The creative photographer

Where there are thousands of fantastic photographers there are hundreds of thousands of amateurs who have taken fantastic photographs. I've had to think a bit lately about what separates the two. Some very well established photographers have posted work up on Flickr or on their personal site that I thought - ehhh, that's okay. Likewise, some very average photographers have posted some striking photos on Flickr that draw my admiration.

What is it that gives a photo that "WOW" factor? I think it's the ability to give notice to things and move us by visuals that nearly everyone else takes for granted. It is also the ability to tell a story in a unique way, such as Carl Iwasaki's famous photo of teenagers going steady. Sometimes it's an unexpected gamble that produces a photograph, like Phitar's photo: salomé spinning. Sometimes it's just seeing a detail in the environment that others overlook.

I could try to imitate, but that only takes me as far as being a good imitator. It seems that in photography, using a fresh approach is what gives any shot the potential. That frustrates me because I feel so stale - writer's-block, inhibition, whatever you wish to call it.

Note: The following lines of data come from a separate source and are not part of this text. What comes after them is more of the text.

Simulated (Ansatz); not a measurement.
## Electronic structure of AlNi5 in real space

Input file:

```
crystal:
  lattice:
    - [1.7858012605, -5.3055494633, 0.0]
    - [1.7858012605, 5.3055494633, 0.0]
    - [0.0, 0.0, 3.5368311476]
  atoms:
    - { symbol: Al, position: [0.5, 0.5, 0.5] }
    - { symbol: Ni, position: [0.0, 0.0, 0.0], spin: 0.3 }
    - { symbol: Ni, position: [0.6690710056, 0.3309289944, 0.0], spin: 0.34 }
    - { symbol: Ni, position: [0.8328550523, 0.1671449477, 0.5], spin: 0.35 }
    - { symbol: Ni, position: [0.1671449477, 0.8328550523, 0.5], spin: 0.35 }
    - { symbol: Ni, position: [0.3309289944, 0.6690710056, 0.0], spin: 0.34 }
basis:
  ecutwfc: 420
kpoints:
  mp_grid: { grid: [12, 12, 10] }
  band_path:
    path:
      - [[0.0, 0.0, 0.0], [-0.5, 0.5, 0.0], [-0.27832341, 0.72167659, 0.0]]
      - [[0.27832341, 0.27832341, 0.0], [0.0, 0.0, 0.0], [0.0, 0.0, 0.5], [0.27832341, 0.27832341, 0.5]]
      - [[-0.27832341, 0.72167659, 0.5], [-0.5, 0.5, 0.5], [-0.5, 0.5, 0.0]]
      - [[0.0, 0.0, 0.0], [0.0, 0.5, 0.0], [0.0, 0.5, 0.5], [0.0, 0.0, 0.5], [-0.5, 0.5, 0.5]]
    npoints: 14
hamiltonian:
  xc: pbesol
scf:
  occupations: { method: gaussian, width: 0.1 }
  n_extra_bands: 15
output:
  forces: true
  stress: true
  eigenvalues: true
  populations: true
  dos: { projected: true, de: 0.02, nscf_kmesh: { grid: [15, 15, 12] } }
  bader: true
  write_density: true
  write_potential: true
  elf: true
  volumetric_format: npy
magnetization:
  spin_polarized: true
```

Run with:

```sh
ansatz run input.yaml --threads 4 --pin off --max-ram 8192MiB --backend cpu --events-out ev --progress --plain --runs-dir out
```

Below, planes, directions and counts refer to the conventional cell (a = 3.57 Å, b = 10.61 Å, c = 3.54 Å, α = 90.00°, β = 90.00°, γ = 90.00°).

Joseph O. Holmes' gallery of photos of people staring at African veldt dioramas is an extraordinary example of a good artistic result. (These pictures somehow remind me of a related Ray Bradbury story.) It would be amazing to delve into his brain with a few questions: What made him think to do this series (AMNH)? Did he naturally envision the result and go for it, or did it strike him at the moment? Was he inspired to do this work, and if so, what inspired him? Is this an imitation of another piece of art that he's seen? Whatever his answers might be to some of these questions, I think we can all agree that he well deserves the $650 a-piece that each of these photographs sell for.